Blue Label Telecoms has reported a revenue increase, to R13,5-billion, for the six months ended 30 November 2017.
The company increased EBIDTA by 9% to R778-million.

Earnings per share were up 110% to 167.43 cents, headline earnings per share rose 109% to 166.68 cents and core headline earnings per share grew 108% to 168.42 cents.

The organisation increased the cash generated from operating activities to R3,1-billion. On inclusion of the gross amount generated on “PINless top-ups”, the effective increase equated to 10

On 2 August 2017, Blue Label, through its wholly owned subsidiary The Prepaid Company, acquired 45% of Cell C and 47.37% of 3G Mobile for R5,5-billion and R0,9-billion respectively.

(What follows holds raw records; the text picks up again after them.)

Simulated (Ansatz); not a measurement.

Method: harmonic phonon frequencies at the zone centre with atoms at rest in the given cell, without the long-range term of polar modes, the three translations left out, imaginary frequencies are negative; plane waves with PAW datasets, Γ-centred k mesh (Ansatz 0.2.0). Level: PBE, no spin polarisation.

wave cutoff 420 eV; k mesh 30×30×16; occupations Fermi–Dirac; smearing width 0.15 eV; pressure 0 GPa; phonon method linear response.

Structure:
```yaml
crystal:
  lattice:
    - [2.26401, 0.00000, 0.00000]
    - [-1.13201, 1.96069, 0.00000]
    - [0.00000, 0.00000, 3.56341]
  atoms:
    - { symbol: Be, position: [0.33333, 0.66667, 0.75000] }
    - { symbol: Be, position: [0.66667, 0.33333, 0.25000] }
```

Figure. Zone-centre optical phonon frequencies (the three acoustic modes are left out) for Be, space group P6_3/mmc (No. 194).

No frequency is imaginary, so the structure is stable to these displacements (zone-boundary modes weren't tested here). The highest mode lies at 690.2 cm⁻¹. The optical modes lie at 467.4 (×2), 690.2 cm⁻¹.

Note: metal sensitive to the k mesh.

Earnings comprised the group’s share of profits in Cell C of R928-million, which included the recognition of an increase in a deferred tax asset of R1,92-billion, of which the group’s 45% share amounted to R865-million, and its share of profits in 3G Mobile of R36-million.

The balance pertained to the remaining companies within the group, inclusive of once-off costs of an imputed IFRS interest adjustment of R21-million attributable to the deferred payment of R650-million relating to the acquisition of 3G Mobile.

The core headline earnings in the current period were negatively impacted by R91-million as a result of the cessation of early settlement discounts and interest forfeiture in lieu of the utilisation of working capital resources to fund the cash element of the Cell C acquisition.

Growth in revenue of 2% was organically achieved through continued expansion of distribution channels. Amounts generated on “PINless top-ups” increased by R1,2-billion from R2,8-billion to R4-billion, equating to an effective increase in South African Distribution of 10%, in that only the gross profit earned thereon is recognised.

Net commissions earned on the distribution of prepaid electricity continued to increase, escalating by R21-million to R124-million (21%) on an increase in revenue generated on behalf of the utilities from R6,9-billion to R8,4-billion (20%).

Gross profit margins declined from 7,84% to 7,68%, primarily attributable to the forfeiture of R50-million of early settlement discounts in lieu of the utilisation of working capital resources to fund the cash element of the Cell C acquisition.